- The Washington Times - Tuesday, March 4, 2003

SEOUL, South Korea, March 4 (UPI) — South Korea and the United States launched a major joint military exercise Tuesday despite protests from North Korea, which called the drills a prelude to a U.S.-led invasion.

The monthlong war game came at a time when tensions are rising on the Korean peninsula after North Korean fighter jets intercepted a U.S. spy plane over the weekend.

North Korea criticized the joint military exercises as a "premeditated military operation to stifle" the communist regime, warning of "nuclear disasters" around the world if it was attacked by the United States.

"The United States and South Korea have started their annual military exercise of Foal Eagle that will continue through April 2," a spokesman of the U.S.-South Korea Combined Forces Command told United Press International.

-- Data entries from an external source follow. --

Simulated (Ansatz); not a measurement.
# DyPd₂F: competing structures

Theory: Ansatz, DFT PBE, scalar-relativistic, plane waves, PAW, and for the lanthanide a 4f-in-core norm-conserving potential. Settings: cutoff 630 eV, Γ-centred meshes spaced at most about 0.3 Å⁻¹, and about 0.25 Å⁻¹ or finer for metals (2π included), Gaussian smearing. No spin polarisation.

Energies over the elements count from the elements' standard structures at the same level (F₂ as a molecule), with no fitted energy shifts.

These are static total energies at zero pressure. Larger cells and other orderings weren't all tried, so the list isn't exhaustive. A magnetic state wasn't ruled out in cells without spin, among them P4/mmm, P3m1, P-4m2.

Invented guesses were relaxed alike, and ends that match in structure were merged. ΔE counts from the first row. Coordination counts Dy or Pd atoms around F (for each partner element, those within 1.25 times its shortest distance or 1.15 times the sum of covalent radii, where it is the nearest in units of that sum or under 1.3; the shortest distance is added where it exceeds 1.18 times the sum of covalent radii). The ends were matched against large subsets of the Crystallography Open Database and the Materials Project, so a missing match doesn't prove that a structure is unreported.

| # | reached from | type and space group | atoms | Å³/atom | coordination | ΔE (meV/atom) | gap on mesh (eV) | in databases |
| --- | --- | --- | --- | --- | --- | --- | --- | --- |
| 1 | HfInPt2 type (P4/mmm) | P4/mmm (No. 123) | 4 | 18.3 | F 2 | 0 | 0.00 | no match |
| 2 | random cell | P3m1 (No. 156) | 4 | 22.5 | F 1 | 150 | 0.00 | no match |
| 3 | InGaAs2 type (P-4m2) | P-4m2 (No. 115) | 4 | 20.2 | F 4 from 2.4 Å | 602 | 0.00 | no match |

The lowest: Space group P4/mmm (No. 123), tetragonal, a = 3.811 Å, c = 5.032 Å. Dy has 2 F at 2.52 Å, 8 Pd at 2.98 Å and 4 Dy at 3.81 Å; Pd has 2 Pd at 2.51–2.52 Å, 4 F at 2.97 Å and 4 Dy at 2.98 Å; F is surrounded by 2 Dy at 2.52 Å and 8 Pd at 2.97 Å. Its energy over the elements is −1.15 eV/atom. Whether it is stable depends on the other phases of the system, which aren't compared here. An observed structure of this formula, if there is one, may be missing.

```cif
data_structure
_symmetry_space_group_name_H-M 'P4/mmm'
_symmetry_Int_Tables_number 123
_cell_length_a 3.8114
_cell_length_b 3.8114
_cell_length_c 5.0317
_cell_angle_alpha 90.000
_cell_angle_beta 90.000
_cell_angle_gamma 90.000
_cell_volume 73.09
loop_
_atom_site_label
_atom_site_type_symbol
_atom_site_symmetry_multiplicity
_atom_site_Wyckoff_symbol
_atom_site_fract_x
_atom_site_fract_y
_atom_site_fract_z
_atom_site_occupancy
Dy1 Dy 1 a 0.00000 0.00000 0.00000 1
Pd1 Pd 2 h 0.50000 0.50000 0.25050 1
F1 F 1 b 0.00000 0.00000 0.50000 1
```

The official said the command had informed North Korea about the exercise to avoid any confrontation. The command said the maneuver was unrelated to fresh concerns about North Korea's suspected nuclear weapons and its missiles.

The joint military drills are "defense-oriented" and designed to improve the U.S.-South Korean combined forces' ability to defend South Korea against "external aggression," the command said in an earlier news release.

The United States and South Korea are scheduled to stage one more military exercise, "Reception, Staging, Onward Movement and Integration," from March 19-26.

South Korea is a key U.S. ally and is home to 37,000 U.S. troops who have been stationed to help defend it from a potential conflict with North Korea under a bilateral defense treaty signed after the Korean War.

North Korea angrily responded to the war games, calling for an immediate end of the drills.

"These unceasing U.S. war drills drive the situation on the Korean peninsula to such a dangerous pitch of tension that a nuclear war may break out on it any moment," the North's state-run Korean Central News Agency said. "All this is part of its premeditated military operation to stifle the DPRK (North Korea) with pre-emptive nuclear strikes and its escalation to all intents and purposes," it said, warning the United States "would be held wholly accountable for the disastrous consequences to be entailed."

The war games came at a time when military tensions are mounting in the wake of North Korea's interception of a U.S. spy plane, the most alarming military face-off between the two countries since a nuclear crisis erupted last year.

Four North Korean MiG fighters intercepted and threatened to shoot down a U.S. Air Force RC-135 reconnaissance plane in international airspace between the Korean peninsula and Japan on Sunday. The interception came after North Korea accused the United States of conducting spy plane flights infringing on North Korean airspace almost daily since Feb. 21, saying they showed the United States was preparing for war on the communist state.

A defense official here told UPI that the U.S.-led U.N. Command, which oversees an armistice on the Korean peninsula, would formally protest about the incident.

"There a possibility that similar incidents will take place because it showed a sense of crisis facing North Korea," he said.

North Korea has raised concerns that it could be the U.S. military's next target after a war in Iraq and urged its people to brace for attack.

The defense official said there were no unusual movements by North Korean troops along the 150-mile inter-Korean border, the world's most heavily armed Cold War frontier.